It is not clear why this might be. Perhaps DfE capacity is all on secondment to the Brexit department. Maybe it is because many of OfS’ powers only kick in on August 1st 2019, so DfE could get away with being more directive in 2018-19. Maybe DfE trusts OfS to do the right thing now it has established itself. Maybe there is an expectation that last year’s priorities are still live – the letter does say that OfS should “continue its work in implementing steers” from last year’s letter. Maybe Damian Hinds (who signed it this year) and Chris Skidmore (who didn’t) are men of few(er) words.

Whatever the explanation, it does mean that much more of OfS’ work in 2019-20 will be down to its own good judgment and internal decision-making. Whether you are a fan of the current incarnation of the regulator or not, governments exist in part to express the priorities of, and act on the concerns of, citizens. What is therefore worthy of considering is whether OfS has delivered on the deliverables that Sam Gyimah asked it to deliver. We have done just that, and the picture is…mixed.

Creating a new regulatory system and ensuring a smooth transition

In this section Sam Gyimah was keen that OfS “actively encouraged” competition in the sector, and specifically wanted it to foster conditions for “innovative new entrants” to create “greater choice” for students. If this has happened, it hasn’t yet manifested. OfS was to ensure that “unnecessary regulatory burden” was avoided to allow high quality providers of “all ages and sizes” to thrive, but the noises from private and specialist providers is that the registration process has proved difficult and complex to navigate. OfS is caught here trying to run a level playing field. Simultaneously protecting students and enabling new providers and provision is a tough balance – although it will probably be more damned if it fails on the former than the latter.

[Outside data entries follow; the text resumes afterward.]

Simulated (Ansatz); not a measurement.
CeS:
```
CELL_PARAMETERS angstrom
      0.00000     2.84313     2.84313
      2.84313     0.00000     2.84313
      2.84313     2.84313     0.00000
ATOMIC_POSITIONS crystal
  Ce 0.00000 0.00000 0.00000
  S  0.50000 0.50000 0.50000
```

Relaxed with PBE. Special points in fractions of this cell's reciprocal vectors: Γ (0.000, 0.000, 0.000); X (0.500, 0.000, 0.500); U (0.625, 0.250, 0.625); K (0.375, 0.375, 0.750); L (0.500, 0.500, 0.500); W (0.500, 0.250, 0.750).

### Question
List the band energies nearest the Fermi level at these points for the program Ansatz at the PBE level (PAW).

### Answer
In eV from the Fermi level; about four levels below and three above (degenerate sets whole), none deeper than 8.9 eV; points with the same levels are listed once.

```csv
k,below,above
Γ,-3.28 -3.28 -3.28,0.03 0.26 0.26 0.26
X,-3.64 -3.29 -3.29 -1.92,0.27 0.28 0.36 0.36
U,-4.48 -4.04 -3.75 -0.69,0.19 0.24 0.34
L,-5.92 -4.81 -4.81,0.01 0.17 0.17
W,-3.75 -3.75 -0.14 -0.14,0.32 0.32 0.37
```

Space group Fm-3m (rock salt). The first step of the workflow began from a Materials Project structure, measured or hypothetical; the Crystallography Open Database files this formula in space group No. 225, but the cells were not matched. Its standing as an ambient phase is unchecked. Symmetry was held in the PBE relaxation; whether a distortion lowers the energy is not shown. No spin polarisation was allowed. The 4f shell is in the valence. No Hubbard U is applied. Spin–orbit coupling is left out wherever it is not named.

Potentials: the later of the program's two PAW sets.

OfS is playing catch up with its targets on registration. The scale of the task, and an anecdotal lack of staff on the job, mean that it has fallen behind. As I write, 307 providers have been added to the register – most of those to follow will be smaller alternative providers and further education colleges. There are questions that need to be asked about some of the process too. Many providers, we hear, have been undertaking significant discussions with the regulator to avoid a condition of registration. What we do know is that a large proportion of those on the register are under some form of enhanced monitoring. What they’re being monitored on is yet to emerge, but a thematic wash up is due from OfS any day now.

We have covered the widespread concern of the the state of student protection plans (one of Hinds’ few interventions is to request a public report on this issue), and recent headlines regarding institutional governance and financial position do not mesh well with the reassurance that all providers have met the registration requirements in this area. We have not had a public assessment in this space for a year or so now, leaving newspaper stories, Michael Barber speeches and gossip to fill the void, so this is probably an area where everyone would benefit from delivery.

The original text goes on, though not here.